Housing Affordability at Its Lowest Ever
A lack of affordable housing in North America is a disgrace. Despite a booming US economy and glowing jobs report, flourishing housing market, affordable housing and homelessness are decades long issues governments can’t seem to solve.
Look at this issue with more depth and concern, you soon discover that housing sales, home equity, low affordability, and homelessness may all be related. Then there’s the connection to free trade, poverty and privileged millionaires.
News Update: The Opportunity Zones: Will it encourage investment in housing in low income areas? President Trump’s investor incentive program involving 8700 “opportunity zones” in all 50 states is in the news again, with a news release on guidance for investors. Its purpose is to create businesses and jobs in low-income areas and lift residents out of poverty. Treasury Secretary Steven Mnuchin predicts that $100 billion in private capital will be invested in the new zones. “This incentive will foster economic revitalization and promote sustainable economic growth.” Investors could save up to 15% on taxes and will need to be committed to the investment for a set time.
Most multinational corporations are located in congested cities and don’t want a change in the profit status quo or their stock values. It’s not that corporate greed is indifferent only to poor people, you see opposition and a lack of funds for housing development of any kind, for any type of buyer. From California to New York to Florida, that attitude is similar.
President Trump’s “Make America Great Again” is a big pain for them which is why attacks on Trump are so persistent and well funded, and enabled through big media propaganda.
Free trade might have made sense in the 1980’s, but as it matured, the rate of poverty, national debt/deficit, problems in the US, Canada, UK, France, Germany, Australia, Sweden, and other advanced nations has rocketed. The fallout has been so intense in the US, it generated a backlash and the election of Donald Trump to correct the problem.

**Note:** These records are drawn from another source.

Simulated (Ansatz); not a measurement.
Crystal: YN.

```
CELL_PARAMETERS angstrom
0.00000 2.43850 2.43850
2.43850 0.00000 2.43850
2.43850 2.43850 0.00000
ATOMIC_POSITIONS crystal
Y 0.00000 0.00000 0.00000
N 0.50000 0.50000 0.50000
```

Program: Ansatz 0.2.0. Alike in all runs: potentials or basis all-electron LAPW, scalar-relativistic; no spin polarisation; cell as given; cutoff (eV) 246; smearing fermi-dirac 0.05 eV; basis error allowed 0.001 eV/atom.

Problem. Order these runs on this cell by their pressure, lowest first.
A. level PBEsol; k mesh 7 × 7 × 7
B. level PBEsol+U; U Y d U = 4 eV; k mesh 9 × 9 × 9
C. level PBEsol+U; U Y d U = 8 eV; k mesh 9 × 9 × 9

Ending Free Trade is a Great Start
Ending free trade and bringing jobs back from Asia is great, yet it won’t solve the housing crisis quickly. In fact, if companies relocate to San Francisco, San Jose, New York, Miami, Los Angeles and other congested areas, it worsens the issue. With good paying jobs in lower density cities, demand in low affordability cities eases.
Chicago, Philadelphia, Phoenix, Baltimore, Indianapolis, San Antonio, Detroit, Kansas City, St Louis, Columbus, Cleveland and many other other neglected cities would become very attractive for Millennials looking for a low priced home. See more data on all housing markets including Chicago, Atlanta, and New York on the US Housing update.
Who would argue against wealth redistribution and building the heartland of America again?
Solving the National Housing Crisis is Good for Everyone
From Realtors to homebuyers, bankers and construction workers, to appliance, flooring and furniture retailers and builders, this coming era is very positive. It’s not just conscience about the unfortunate — it’s healthy for everyone. So why is this problem not resolved?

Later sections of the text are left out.